But then, that power that comes with feeling in control, the power that comes with knowing that the crazy mismatched pieces of my life were fit together by me…well that moment of clarity and self conviction makes all that agonizing and scrutiny worthwhile. And if I fall in a wrong decision, if I die in a lion’s fight, well choosing to do so is the difference between walking onto the battlefield and walking onto the battlefield with your head held high. At least then, the slightly fading scars you bear are authentic and vintage.
And then, just like that, somewhere in between learning to dot my i’s and writing a thesis, somewhere in between a school playground and the real world, somewhere in between britney spears…and a more psychotic britney spears, I stand knee deep in opaque, gray muck finally ready to be labeled an adult.
my first thought was THIS IS SO AMAZING.
and then I paused and pondered that YES IT IS and DO I THINK SO BECAUSE IT SO DESCRIBES ME AS WELL
love all the betweens….
wow, this was a really good post. really good. i am speechless, that’s how good it was. you so captured the feeling so well! thank you for posting this.

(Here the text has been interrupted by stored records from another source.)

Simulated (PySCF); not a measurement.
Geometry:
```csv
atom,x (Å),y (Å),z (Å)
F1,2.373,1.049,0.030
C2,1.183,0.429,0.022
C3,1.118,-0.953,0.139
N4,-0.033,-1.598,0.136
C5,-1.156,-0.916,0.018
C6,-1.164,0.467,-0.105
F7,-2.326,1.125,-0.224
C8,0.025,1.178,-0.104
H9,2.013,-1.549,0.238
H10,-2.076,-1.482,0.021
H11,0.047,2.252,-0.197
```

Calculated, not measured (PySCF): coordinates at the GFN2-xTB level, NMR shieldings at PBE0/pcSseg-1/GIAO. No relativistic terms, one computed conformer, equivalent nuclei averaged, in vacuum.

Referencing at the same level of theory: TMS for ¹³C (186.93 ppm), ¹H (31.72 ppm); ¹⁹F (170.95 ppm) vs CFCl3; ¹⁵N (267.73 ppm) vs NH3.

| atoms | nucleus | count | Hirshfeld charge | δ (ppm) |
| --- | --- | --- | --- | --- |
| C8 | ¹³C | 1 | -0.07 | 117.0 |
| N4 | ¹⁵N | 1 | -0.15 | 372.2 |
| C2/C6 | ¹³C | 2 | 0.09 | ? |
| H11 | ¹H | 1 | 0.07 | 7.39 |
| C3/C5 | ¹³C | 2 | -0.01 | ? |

That is an amazing post. I graduate in 7 months, and I expect to think those same things. You have already accomplished so much by graduating- so have some fun. And be an adult!
Beautifully written. And I get it. I wrote a little (and not so well written) blog about that recently too. To be cliche – an Oprah “Ah-Ha moment.” Feels good, huh?
Thanks for stopping by my blog. I’ll b e back here often
great post. i am just about to change the direction in my life right now and i really do expect great things. scary, but in a good way.